Overview
As the ruler of one of seven ancient cities, you must build your empire to defeat your enemies and reign supreme. Collect resources, build structures, develop an army, and erect your Wonders across three ages of card drafting.
Featured on: Best Card Drafting Board Games
See also: How To Play 7 Wonders – Simplified
Ryan’s Review
Likes
- Lots of routes to victory
- You don’t know who won until the very end
- Lots of strategy, including adapting on the fly
- Games can move quickly
- Fairly balanced
Dislikes
- Not all Wonder tableaus are equally helpful
- Blocking others can cost you your whole game
- Direct interaction only with players sitting next to you
First Impressions
7 Wonders was one of the first real strategy games I played. I was excited — and slightly nervous. The explanation took a bit longer than simpler games, but I’d already started forming a strategy. In my head it was just a card game with a personal board. I didn’t yet know it was a card drafting game.
Thoughts
This game can seem intimidating at first. You manage a hand of cards, pass it to your neighbour, build a tableau in front of you, and try to rack up Victory Points. Once you understand the drafting mechanic, though, it flows naturally.

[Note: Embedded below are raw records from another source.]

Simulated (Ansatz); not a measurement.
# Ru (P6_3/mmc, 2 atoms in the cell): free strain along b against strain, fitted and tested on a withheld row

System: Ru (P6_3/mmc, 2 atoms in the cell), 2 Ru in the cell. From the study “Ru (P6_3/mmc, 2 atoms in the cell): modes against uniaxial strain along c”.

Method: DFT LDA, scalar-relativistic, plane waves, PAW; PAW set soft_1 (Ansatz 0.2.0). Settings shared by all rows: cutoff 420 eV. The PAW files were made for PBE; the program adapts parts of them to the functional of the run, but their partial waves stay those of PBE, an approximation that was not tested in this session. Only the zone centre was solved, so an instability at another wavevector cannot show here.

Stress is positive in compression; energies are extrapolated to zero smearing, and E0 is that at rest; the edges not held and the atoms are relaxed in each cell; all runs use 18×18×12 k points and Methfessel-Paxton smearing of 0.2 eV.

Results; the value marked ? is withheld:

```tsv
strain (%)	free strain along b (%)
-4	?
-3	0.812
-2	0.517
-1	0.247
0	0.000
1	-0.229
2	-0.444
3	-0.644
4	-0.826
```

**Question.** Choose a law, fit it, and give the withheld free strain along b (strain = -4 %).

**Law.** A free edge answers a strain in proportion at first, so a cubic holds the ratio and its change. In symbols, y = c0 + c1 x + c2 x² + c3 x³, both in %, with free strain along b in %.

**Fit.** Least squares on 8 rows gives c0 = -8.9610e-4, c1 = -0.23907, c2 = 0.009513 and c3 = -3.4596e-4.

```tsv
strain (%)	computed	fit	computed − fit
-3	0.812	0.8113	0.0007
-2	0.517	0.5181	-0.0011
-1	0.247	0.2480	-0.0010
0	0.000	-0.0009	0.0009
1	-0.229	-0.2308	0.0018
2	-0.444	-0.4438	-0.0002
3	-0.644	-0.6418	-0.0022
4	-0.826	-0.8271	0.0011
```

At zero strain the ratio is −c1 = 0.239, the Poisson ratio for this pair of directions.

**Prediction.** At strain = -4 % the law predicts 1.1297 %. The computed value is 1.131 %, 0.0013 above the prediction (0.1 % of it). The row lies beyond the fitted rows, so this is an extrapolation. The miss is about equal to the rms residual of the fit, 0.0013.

The early game is forgiving. You get a hand, can ask questions, and nothing moves too fast. Resource cards are generally best early — and they’re only available in the first two of three ages. I learned this by watching a more experienced player and mirroring their strategy. That’s actually a great way to learn 7 Wonders.
Card drafting creates interesting tension. Every pick is a trade-off: best for me right now, or deny a good card to my neighbour? Blocking the person next to you is polarizing — satisfying when it works, costly when it doesn’t. Experienced players learn to have backup plans, like using a block card for coins or Wonder stages instead of letting it hurt them.
The routes to victory are genuinely varied. Blue cards give direct VP. Green cards stack for science sets. Red cards build your military. Purple guilds score based on your opponents’ cards. Yellow cards handle commerce. You can’t plan too far ahead — you’re subject to the luck of what gets passed to you — but adapting is part of the strategy.
Direct interaction is limited. You really only affect your immediate neighbours. In a 4+ player game, you might never directly clash with someone across the table. I enjoy interaction, but I’ll say this doesn’t detract from how good the game is — it just shapes the style of play.
Military cards are a love/hate element. Stack armies for VP, but your neighbour can wipe out your effort in a turn or two. Start army cards early and you’ll hear it from your friends.
Balance is solid. Almost every game we’ve played came down to the final scoring — you genuinely don’t know who’s winning until you count. That’s a quality that keeps people engaged to the last card.
Conclusion
After two or three plays, 7 Wonders becomes fast and intuitive. It’s almost simple enough to be a gateway game — Sushi Go scratches a similar itch with less complexity — but 7 Wonders rewards mastery. The set end time (after the third age) and multiple victory paths mean you can play it repeatedly with different strategies. We’ve run a full 4-player game in under 25 minutes. Highly recommended for anyone who’s played a few games and wants something with more depth.